Dilemma regarding htmlentities() - when it must be used and when it can be omitted

I understand what htmlentities() does and that it can increase security() but I don’t want to use it indiscriminately. My dilemma is as follows -

I have a project that accepts user input via a form, the form data is analysed and searched for the occurrence of particular strings. Now whilst the data displays ok in a browser the actual text is obviously interspersed with additional characters which makes analysing it difficult.

My questions are -

  1. If submitted text is not converted using htmlentities() is it only a threat if you click on it?
  2. Does htmlentities() have any benefit in preventing SQL injection? ie can I save it unconverted and just convert it before I display it?
  3. If input is not converted using htmlentities() is there any threat if it is never saved to a database and never displayed in a browser?

Sorry if this sounds a bit dumb, but I like to understand as fully as possible

Actually I have just realised I can use html_entity_decode() during analysis to convert back temporarily, but I’d still be interested to hearing comments / feedback on the 3 questions above.

I will try to answer…

En/decoding html entities is not used to prevent sql injections. For this you have prepared statements. So you can (and should) save the inputted text into the database without any changes.

You need to html encode your text before you output it to the browser to prevent XSS (cross-Site-scripting) attacks.
Let’s assume a user puts the following in an input field

"><script>alert("XSS Attack")

And you save it to your database.

If you now load this text from the db and use it to show it in the DOM of your website, the browser will execute the script. Of course here the script can do anything not only alert an attack :slight_smile:

The problem here is, that if you use the text to put it back in an input field (for example for editing) you should not encode it. But if you use it as plain text in the DOM you need to.

1 Like

understood and clarified - thanks

you mean htmlentities() yea ?

you mean display it in a browser yea ?

thanks for your effort and time - much appreciated

There are several methods to do this encoding. You can also encode it in your JavaScript code if the text is loaded with Ajax for example. So I used just the word encode but yes, you can also use htmlentities()

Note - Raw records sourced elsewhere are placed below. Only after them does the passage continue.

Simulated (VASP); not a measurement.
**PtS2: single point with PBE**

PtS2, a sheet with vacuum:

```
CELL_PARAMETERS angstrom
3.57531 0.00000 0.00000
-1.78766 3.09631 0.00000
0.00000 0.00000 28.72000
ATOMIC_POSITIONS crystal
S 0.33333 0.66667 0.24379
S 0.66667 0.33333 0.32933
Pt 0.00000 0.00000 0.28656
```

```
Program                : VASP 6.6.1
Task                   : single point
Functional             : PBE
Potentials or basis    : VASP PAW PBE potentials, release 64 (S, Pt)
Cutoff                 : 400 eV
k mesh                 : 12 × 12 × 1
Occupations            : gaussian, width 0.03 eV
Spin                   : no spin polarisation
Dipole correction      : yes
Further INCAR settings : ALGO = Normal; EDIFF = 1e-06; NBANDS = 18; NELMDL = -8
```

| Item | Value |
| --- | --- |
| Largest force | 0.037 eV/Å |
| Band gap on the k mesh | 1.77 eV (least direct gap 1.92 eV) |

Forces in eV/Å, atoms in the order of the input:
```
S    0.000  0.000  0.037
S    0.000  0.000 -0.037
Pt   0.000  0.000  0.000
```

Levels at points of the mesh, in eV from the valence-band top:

Same here. There are several ways to display text in your browser. And depending on the way it is done, the text must have other content to execute a script (I just gave one possible example)

1 Like

Excellen ! Thanks so much, cleared up so much misunderstanding and I learned a lot as well - cheers

Can I please ask an off topic question seeing your title is Mentor :grinning:. I asked a question about developing an html 5 pattern using regex but only getting replies about the PHP part - is there a better place or better way to ask please

Sorry i can’t help here much. I am not a specialist on regex. But RegEx is RegEx. It does not differ on HTML, JavaScript or PHP. So I think you have some kind of misunderstanding here

1 Like

But do you understand what its primary purpose is?

Sometimes we need to show HTML in a web page, such as the following.

<b>some text</b>

If we put that HTML in a web page without using HTML entities then the browser will format the HTML the same as if it was all the other HTML. So we can use HTML entities as in the following that the browser converts to the HTML we want shown.

&lt;b&gt;some text&lt;/b&gt;

Using HTML entities for security purposes is a secondary purpose. I suggest not trusting it for use for security.

Perhaps you need to use a HTML parser to audit for dangerous elements, especially links and scripts. However Cross Site Scripting Prevention - OWASP Cheat Sheet Series seems to have good advice.

Thank you for expanding. Most helpful. Cheers.